One of the major reasons the Cougs were able to greatly surpass expectations this year was the emergence of Matt Way as a bonafide staff ace. Way went from a part-time starter last year to an all-Pac 10 performer this season. Time and time again, the lefty came through with great pitching performances that kept the Cougs in games and gave them the opportunity to make those trademark late-inning rallies just a little bit easier.
So how did a guy who started just five games last year with decent results turn into such a dominating performer? Well he gave up less runs of course. His ERA went from 4.01 down to a very pretty 2.49. So thats it, that's all we have to look at it. Matt Way is more awesome because he gives up less runs!
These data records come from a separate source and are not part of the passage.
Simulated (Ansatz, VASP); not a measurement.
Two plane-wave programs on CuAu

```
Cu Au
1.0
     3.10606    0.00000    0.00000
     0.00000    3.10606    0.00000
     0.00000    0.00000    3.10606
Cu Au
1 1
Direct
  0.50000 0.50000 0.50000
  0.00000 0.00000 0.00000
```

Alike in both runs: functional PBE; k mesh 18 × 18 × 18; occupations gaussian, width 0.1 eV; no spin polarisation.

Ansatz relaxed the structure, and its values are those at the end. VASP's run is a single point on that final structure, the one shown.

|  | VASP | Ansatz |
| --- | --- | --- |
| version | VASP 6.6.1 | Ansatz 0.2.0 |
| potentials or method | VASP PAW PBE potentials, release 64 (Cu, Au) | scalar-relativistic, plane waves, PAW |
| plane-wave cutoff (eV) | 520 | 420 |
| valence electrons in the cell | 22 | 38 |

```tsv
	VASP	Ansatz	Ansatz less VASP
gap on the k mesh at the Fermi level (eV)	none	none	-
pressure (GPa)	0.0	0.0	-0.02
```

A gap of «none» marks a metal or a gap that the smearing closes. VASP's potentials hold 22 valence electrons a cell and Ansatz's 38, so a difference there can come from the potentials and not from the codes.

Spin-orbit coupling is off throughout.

Well that is just a little too easy. To find out exactly where that one and a half run drop in ERA came from, we need to look at some slightly more advanced stats.
First, strikeout percentage (what's this?). Matt Way was significantly more proficient at striking guys out this year. He went from a not-too-shabby 21.5% last year to team-leading 27.2% this year. That's 5.7% less guys that even had the opportunity to put the ball in play to get a hit. For those of you that have ever watched baseball, you'll know that it is quite difficult to score runs without making contact (except of course that old sprint to first and make the turn to second when you walk trick in little league).
Second, BABIP (what the heck is that?). Less balls hit off of Way pitches landed safely for hits, to the tune of a 27 point drop (.322 to .295). For simplicity's sake, I'll break this down into two factors: luck and making better pitch locations. Luck involves things the pitcher can't control, like those little bloopers and seeing eye singles and how much ground the defense can actually cover to prevent them. Better pitch location (such as a fastball on the inside corner) can make it more difficult to make solid contact and get a hit. Better pitch location comes from more pinpoint control. I'm going to assume this was not the case for Mr. Way, since his walk percentage actually went up (6.6% to 7.4%).
So Matt Way was luckier this year that he was last year. I didn't watch the team last season at all, and I've only had the chance to see a live broadcast of this season's Cougs once (on a four inch screen), so I cannot say for sure that the Washington State defense can cover more ground that it did last year. However, I would be willing to bet that they do.
To further back up this argument, compare Way's FIP (what's this) from the last two years. While his raw ERA went from 4.01 to 2.49, his FIP only dropped from 4.20 to 3.87. So when we take out fielding as a factor, 2008 Matt Way does not look much different from 2009 Matt Way. That small drop can be attributed to his improvement in striking out batters.
Does this mean we should be less confident with Matt on the mound against Arkansas? Of course not. If anything, you should be more confident now that you are aware of these numbers. If Matt is having an off day, he has 8 eight guys around him that can pick up the slack by preventing those fly balls from dropping in the gap and those grounders from sneaking through the hole. If Matt is on his game, then the only thing the Cougs will have left to do is decide whether they like their hog cooked on the rotisserie or buried in the ground.